The Ancient Egyptians built their great Pyramids by pouring concrete into blocks high on the site rather than hauling up giant stones, according to a new Franco-American study.

The research, by materials scientists from national institutions, adds fuel to a theory that the pharaohs’ craftsmen had enough skill and materials at hand to cast the two-tonne limestone blocks that dress the Cheops and other Pyramids.

Despite mounting support from scientists, Egyptologists have rejected the concrete claim, first made in the late 1970s by Joseph Davidovits, a French chemist.

The stones, say the historians and archeologists, were all carved from nearby quarries, heaved up huge ramps and set in place by armies of workers. Some dissenters say that levers or pulleys were used, even though the wheel had not been invented at that time.

Until recently it was hard for geologists to distinguish between natural limestone and the kind that would have been made by reconstituting liquefied lime.

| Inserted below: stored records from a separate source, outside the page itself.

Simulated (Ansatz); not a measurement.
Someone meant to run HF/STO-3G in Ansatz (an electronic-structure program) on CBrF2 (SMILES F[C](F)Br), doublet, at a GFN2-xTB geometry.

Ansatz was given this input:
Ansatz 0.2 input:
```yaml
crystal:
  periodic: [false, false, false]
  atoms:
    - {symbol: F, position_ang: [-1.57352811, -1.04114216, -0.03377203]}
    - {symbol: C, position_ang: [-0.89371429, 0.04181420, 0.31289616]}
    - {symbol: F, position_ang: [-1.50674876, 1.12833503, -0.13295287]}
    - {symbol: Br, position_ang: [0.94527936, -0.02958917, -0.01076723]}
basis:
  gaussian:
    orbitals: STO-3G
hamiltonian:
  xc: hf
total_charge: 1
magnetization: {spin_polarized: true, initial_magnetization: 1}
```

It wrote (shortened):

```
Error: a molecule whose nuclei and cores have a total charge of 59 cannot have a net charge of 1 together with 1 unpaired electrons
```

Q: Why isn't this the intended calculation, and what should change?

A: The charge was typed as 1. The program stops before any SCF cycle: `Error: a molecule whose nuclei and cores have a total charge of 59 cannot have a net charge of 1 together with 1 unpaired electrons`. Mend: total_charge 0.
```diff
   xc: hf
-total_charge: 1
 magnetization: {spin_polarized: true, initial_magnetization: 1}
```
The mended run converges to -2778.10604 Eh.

But according to Professor Gilles Hug, of the French National Aerospace Research Agency (Onera), and Professor Michel Barsoum, of Drexel University in Philadelphia, the covering of the great Pyramids at Giza consists of two types of stone: one from the quarries and one man-made.

“There’s no way around it. The chemistry is well and truly different,” Professor Hug told Science et Vie magazine. Their study is being published this month in the Journal of the American Ceramic Society.